$(2^n)! = \sum_{k=0}^{m-1} a_k b_k^{c_k} $?

Question

While reading Dick Lipton's blog, I stumbled across the following fact near the end of his Bourne Factor post:

If, for every $n$, there exists a relation of the form $$ (2^n)! = \sum_{k=0}^{m-1} a_k b_k^{c_k} $$ where $m = poly(n)$, and each of the $a_k$, $b_k$ and $c_k$ are $poly(n)$ in bit length, then factoring has polynomial sized circuits.

In other words, the $(2^n)!$, which has an exponential number of bits, can potentially be represented efficiently.

I have a few questions:

• Could someone provide a proof of the above relation, tell me the name and/or provide any references?
• If I were to give you $n$, $m$ and each of the $a_k$, $b_k$ and $c_k$, could you provide me a polynomial time algorithm to check the validity of the relation (i.e. is it in $NP$)?

Answer 1

I’ll comment on why a relation as in the question $$ (2^n)! = \sum_{k=0}^{m-1} a_k b_k^{c_k} $$ (for every $n$) helps factoring. I can’t quite finish the argument, but maybe someone can.

The first observation is that a relation as above (and more generally, the existence of poly-size arithmetic circuits for $(2^n)!$) gives a poly-size circuit for computing $(2^n)!\bmod x$ for $x$ given in binary: simply evaluate the sum modulo $x$, using exponentiation by repeated squaring.

Now, if we could compute $y!\bmod x$ for arbitrary $y$, we could factor $x$: using binary search, find the smallest $y$ such that $\gcd(x,y!)\ne1$ (which we can compute using $\gcd(x,(y!\bmod x))$). Then $y$ must be the smallest prime divisor of $x$.

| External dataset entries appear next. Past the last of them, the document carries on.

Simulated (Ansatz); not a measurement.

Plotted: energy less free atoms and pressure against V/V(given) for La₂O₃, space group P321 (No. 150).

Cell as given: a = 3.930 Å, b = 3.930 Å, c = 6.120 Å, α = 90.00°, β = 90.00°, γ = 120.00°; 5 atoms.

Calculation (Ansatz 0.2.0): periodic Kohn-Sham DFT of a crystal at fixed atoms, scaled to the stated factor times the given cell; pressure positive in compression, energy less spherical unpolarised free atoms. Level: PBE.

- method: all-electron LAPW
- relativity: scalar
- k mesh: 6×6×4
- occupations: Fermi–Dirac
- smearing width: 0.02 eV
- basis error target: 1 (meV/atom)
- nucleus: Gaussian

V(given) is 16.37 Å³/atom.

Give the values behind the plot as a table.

If we only can do powers of $2$ for $y$, we can still try to compute $\gcd(x,(2^n)!)$ for every $n\le\log x$. One of these will be a nontrivial divisor of $x$, except for the unfortunate case when there is an $n$ such that $x$ is coprime to $(2^n)!$, and divides $(2^{n+1})!$. This is equivalent to saying that $x$ is square-free, and all its prime factors have the same bit-length. I don’t know what to do in this (rather important, cf. Blum integers) case.